If in any primary held to nominate candidates for state and/or district offices there should be no local office(s) to be nominated at the same time, the respective candidates for the state and/or district offices are permitted to submit lists of proposed commissioners. R.S. 18:400(E).
Consequently, where, as in the case at hand, a primary is being held to nominate state/district offices (non-local candidates being the contestants) and local offices, and there are no local candidates affiliated with the same political party with which a given state/district candidate is affiliated (the present plight of Mr. Britton), there is no specifically applicable provision of R.S. 18:384-423 (Act 1 of 1975) prescribing that the state/district candidate may submit commissioners.
However, there is a very clear provision in the statute designed to assure poll commissioner representation for each political party having a state/district candidate, such as the Republican Party in this instance, the result of which is to afford party representation in each polling place. That section, R.S. 18 ¡400(D) provides
“D. Notwithstanding any provisions of this Part to the contrary, in every primary election held under the provisions of this Part each political party having one or more candidates for office shall be entitled to be represented by at least one commissioner in each voting precinct where such a candidate or candidates are to be voted upon in the manner hereinafter provided.

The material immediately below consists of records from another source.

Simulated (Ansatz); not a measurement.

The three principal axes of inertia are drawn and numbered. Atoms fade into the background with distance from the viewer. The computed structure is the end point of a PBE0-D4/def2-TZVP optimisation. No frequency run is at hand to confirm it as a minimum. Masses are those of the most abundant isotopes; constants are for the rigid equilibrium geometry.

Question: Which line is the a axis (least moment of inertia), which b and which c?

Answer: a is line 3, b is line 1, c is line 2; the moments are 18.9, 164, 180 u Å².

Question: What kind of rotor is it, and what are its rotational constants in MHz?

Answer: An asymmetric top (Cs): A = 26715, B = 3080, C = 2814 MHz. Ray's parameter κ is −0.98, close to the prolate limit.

“In the event that two or more political parties each have a candidate or candidates whose name appears on the ballot in that precinct and if during the drawing of the commissioners at least one of the commissioners does not represent each of the political parties, then the person selected by the board of supervisors to draw the balls from the wheel or receptacle shall dispose of the same number of balls that there are political parties to be represented, beginning with the last ball drawn which represents a political party for which a commissioner has already been selected. The person shall then draw another ball to replace the last such ball and continue such action until a commissioner is selected to fulfill the requirements hereof. The person shall continue the selection until each political party is represented by at least one commissioner.” (Emphasis provided)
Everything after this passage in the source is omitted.